Kau Tapen is on the Argentine side of the island of Tierra del Fuego, south of the Strait of Magellan (windy) and just north of Cape Horn (windier). It takes such shelter as it can below a ridge above the valley of the Río Grande. It is just as far south as Blackpool is north, but the only time a bikini is to be seen at Kau Tapen is in the lodge’s sauna. It is two weeks past midsummer, and I am wearing two thermal layers, a down waistcoat, a wind-stopping fleece, two pairs of leggings and two pairs of socks below rain jacket and waders. I’m even wearing two hats, and I feel a little over-dressed, until I step outdoors. It is 4ºC. There is fresh snow on the Chilean hills. I now understand why the characters in Bruce Chatwin’s book In Patagonia all have red hands.

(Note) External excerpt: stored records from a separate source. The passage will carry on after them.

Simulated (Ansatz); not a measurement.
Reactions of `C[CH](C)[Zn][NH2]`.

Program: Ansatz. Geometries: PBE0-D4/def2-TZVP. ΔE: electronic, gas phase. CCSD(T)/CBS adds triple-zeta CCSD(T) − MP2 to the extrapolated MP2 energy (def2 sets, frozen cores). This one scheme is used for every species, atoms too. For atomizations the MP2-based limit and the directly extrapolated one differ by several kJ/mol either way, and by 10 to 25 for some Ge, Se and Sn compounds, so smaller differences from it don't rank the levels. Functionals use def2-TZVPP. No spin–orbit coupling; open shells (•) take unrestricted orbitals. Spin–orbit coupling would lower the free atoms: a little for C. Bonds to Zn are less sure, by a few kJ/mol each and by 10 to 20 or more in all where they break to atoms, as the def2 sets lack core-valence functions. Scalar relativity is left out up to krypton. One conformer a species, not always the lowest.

I had left beautiful Buenos Aires in a heat wave and landed in the two-horse town of Río Grande, where the raindrops ran horizontally across the cabin window. Why? Why becomes apparent as we drive away from the lodge, over the ridge where condors hang, and see the Río Grande itself, winding across a gravel plain marked with the scars of old meanders. There is a thrilling bleakness in this landscape and the river holds the largest sea trout in the world. Kau Tapen has access to a 20-mile stretch of it. A herd of guanacos canters along a camel-brown ridge as we drive down to the first pool.

I’m fishing with guide Agustín Garcia Bastons on a pool called “Morita’s” and using a single-handed rod. The wind is not so bad closer to the river, but it is still strong enough to put my casting technique to the test, until I start working with it. The wind is a stern examiner; it is also the sea trout-fisherman’s friend – it ruffles the water and makes fish that are normally spooky in daylight more inclined to take a fly, like the one that takes mine half way down the pool. It is only small – around 3lbs – which is lucky, because as I am playing it, my reel detaches from my rod and falls into the water. My tackle has failed its first test.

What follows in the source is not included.